Sunday, September 23, 2007

 

Letter on biofuels, climate change, peak oil and food inflation

Recently I had a letter to the editor published. The reason why we came to the property which grows food was peak oil. I never thought 20 months later that it is all starting to show up in food prices.

Here it is:

16 Sept 2007

The Observer
Kapiti Observer


Dear editor,

Local body candidate Robert Atack rightly draws attention to Kapiti's future with climate change but without cheap oil.

On August 23 the Dominion Post reported that phosphate fertiliser di-ammonioum phosphate had rocketed 80% in two months largely as countries such as China were using it to fertilise their vast tracts of land in biofuels. No doubt this will feed through to food prices.

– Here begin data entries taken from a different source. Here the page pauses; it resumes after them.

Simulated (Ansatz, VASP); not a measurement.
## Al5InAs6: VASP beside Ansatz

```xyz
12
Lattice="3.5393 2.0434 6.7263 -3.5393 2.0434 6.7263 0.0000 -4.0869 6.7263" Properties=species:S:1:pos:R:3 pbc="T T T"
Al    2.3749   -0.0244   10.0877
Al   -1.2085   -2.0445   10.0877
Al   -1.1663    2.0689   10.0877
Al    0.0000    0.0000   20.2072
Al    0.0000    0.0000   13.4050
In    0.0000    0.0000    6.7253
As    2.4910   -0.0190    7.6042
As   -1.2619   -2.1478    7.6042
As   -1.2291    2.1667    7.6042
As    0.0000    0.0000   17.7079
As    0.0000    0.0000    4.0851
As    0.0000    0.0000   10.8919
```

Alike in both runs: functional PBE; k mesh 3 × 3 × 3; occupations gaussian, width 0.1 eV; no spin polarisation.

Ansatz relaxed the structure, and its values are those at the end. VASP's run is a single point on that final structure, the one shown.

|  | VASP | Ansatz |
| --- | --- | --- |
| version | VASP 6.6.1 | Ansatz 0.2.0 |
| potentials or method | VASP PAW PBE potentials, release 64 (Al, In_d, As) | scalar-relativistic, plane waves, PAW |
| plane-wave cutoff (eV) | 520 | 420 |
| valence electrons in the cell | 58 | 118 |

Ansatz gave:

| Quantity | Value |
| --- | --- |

On TV3 on September 15th the President of Federated Farmers attributed the 100% rise in the price of wheat this year partly to the competition from biofuels for land use.

The scramble for biofuels is an illusory solution to the end of cheap oil. It is already stealing food from the poor in Mexico and Italy. This year close to 25% of the US corn crop will go to biofuel. Next year, with over 70 more bio-fuel plants under construction, the figure will be even higher. When US farmers grow more corn, they also grow less wheat and soybean. So the ripple effect is extending across all grains, and right around the world.

Butter is up 23% this week. International prices have doubled during the past two years on the back of drought pressures on milk production and competition for cattle feed from biofuel producers causing a world shortfall of milk. Cheese is next.

Climate change is also a contributor to soaring wheat prices. Many exporting countries suffered a mix of droughts, hot winds and flooding. Australian crops were down 50% last year. Time Magazine, Aug 27, warns, "And, if the world warms as expected over the coming decades, the terrible farming year of 2007 may be just the beginning."

If the production of oil peaked in April 2005 as many experts believe, this is feeding through to food price inflation remarkably quickly. With rises in interest rates and the price of electricity, petrol and food, households will have less disposable income. That is all the more reason to constrain rates by putting expensive roading projects on hold, to encourage local food growth (without expensive fertilisers), and to limit housing encroachment on first class horticultural land. Heritage fruit trees could be planted on public land. And now, oh for a local dairy factory!